Opening these airwaves will mean unprecedented access to wireless transmission for small companies and startups that can't afford to license existing spectrum space from the government. The frequencies, which are long-range, would be perfect for broadcasting WiFi, and wouldn't require any licensing fees from companies that use it. That will drive ubiquity, much as openness on the short-range spectrum for Bluetooth and WiFi has for those technologies.
White space is usually reserved for a buffer between TV channels, but because broadcast TV is going the way of the dodo thanks to federal mandate, the FCC has elected to open the contentious space for innovators like Google, Microsoft, Intel and Dell to toy with. Of course, any company with the capital could develop a 700MHz device, and there are talks of ultra-cheap nationwide broadband for rural or low-income residents finally democratizing Internet access and eliminating dial-up.
There were, however, a handful of special interests bemoaning the opening of the 700MHz spectrum: Dolly Parton, for one, championed the opposition on behalf of performers, along with mega-churches and sports leagues. They said that the usage of the 700MHz band could interfere with short-range microphone technologies that are crucial for staging big events. The FCC has decided in favor of opening white space despite such complaints, after reviewing several prototype 700MHz devices and apparently finding them workable additions to white space usage.
The use of the new spectrum space could significantly alter the communications landscape, as companies like AT&T, Sprint and Verizon proceed with plans to build out their 4G wireless infrastructure on more expensive, licensed parts of the spectrum. Upstart competitors touting similar speeds and much cheaper service could make many of their investments moot.

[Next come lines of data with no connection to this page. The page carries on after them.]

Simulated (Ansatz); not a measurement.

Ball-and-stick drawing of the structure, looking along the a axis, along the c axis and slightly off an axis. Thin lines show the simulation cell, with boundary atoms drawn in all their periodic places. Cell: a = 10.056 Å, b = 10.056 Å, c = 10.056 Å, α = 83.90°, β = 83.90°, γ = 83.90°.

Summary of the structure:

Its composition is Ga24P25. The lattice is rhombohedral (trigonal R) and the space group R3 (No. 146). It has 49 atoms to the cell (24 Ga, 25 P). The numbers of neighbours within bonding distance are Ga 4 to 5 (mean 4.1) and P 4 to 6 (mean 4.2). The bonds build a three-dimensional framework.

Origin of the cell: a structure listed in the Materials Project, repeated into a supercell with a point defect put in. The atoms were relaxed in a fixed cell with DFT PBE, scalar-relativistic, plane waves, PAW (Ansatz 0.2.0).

For now, however, the three companies are content to churn out 3G devices that make increasingly better use of short-range WiFi. AT&T is shipping the new Blackberry Bold by RIM starting Tuesday for $300 with a 2-year contract, and T-Mobile is now shipping several devices like the Blackberry Pearl Flip that can make VOIP calls over WiFi, saving your precious minutes for out-in-the-wild calls. AT&T has big WiFi news this week too, finally making Starbucks WiFi spots free for Apple iPhone and Blackberry users after several false starts this summer.
But while the service providers and their closest buddies might be anxiously awaiting industry changes, wireless handset makers continue their rout. Nokia announced today that the company is reorganizing as it "continues to change and renews some of its activities." In straight-talk, that means cutting 600 jobs in Sales, Marketing and R&D. Of course, that loss is a mere blip compared to the house-cleaning going on at Motorola , which announced on November 2nd that it will hack 3,000 employees from its payroll in pursuit of an $800 million expenditure cut planned for 2009. As those measures suggest, Motorola's earnings call on that day produced dismal Q3 numbers.